The Montessori Method

What is Montessori?

Montessori is a teaching methodology based on the natural learning processes of children. Dr. Maria Montessori, an Italian physician, developed the method more than 90 years ago. Dr. Montessori used the term “the absorbent mind” to describe how a young child learns in a comfortable and stimulating environment. Within such an environment, a child becomes absorbed in work, developing concentration, independence, and self-discipline.

Dr. Montessori believed that children learn best through their senses. By working with concrete materials, the child begins to understand abstract concepts. With guidance by a trained Montessori teacher, the child gradually masters the different materials and concepts. As the child masters each task, it reinforces learning as a positive experience. Success develops the child’s self-confidence and self-esteem.

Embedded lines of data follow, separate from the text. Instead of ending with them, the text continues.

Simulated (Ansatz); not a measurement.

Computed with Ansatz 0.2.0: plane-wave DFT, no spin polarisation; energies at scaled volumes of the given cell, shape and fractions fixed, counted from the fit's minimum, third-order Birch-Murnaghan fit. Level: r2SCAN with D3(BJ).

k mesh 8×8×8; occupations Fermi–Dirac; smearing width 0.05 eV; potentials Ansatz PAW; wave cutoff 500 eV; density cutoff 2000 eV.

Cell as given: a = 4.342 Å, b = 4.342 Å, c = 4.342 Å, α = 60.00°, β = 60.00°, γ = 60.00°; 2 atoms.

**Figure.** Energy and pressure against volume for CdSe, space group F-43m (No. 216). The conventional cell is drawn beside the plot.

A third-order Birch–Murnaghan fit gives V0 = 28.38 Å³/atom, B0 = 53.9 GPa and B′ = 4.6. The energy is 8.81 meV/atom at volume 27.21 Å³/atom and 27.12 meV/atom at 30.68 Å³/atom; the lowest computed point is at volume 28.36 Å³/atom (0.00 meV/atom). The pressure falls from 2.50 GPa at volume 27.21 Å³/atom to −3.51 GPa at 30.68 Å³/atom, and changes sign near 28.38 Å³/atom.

The Montessori preparation-training program is 320 contact hours plus an academic year of supervised internship. During the internship, teachers learn how to use a variety of the specially designed educational materials. The intent is to allow children to learn using the materials while the teacher acts as a guide.

A Proven Approach

The approach has proven successful over the past 90 years to be effective in any culture and for all socio-economic groups. As a result, the number of Montessori schools has expanded rapidly throughout the world. During the last decade, the Montessori movement has grown rapidly in both public and private education. It is estimated that prior to 1985 approximately 750 private Montessori schools existed. No public schools had the Montessori program at that time. Since then, the number of private schools has expanded to 2,500 in the private sector and 1,250 in public school systems throughout the United States.

The Classroom

The classroom, called a “Montessori environment,” generally has 20-25 students, a teacher, and an aide. Each environment has about a dozen open shelves arranged around the classroom to create separate and
defined areas of study. Each area has a large set of perfectly complete didactic materials and lessons. Children freely choose their tasks, as long as they know how to utilize the material. If they do not, they may ask for an individual presentation.

The Materials

The specially designed materials are used to teach practical life skills (necessary for fine motor development and the ability to increase the child’s focus and concentration, as well as sense of independence); sensory-motor education and cognitive skills development; language arts; and mathematics. Additionally, special materials and furniture are used in the Montessori library and listening center, the art center, the social studies center, and a science center that includes botany, zoology, animal classification and microscopy. Each of the areas requires a variety of materials not normally used in classrooms.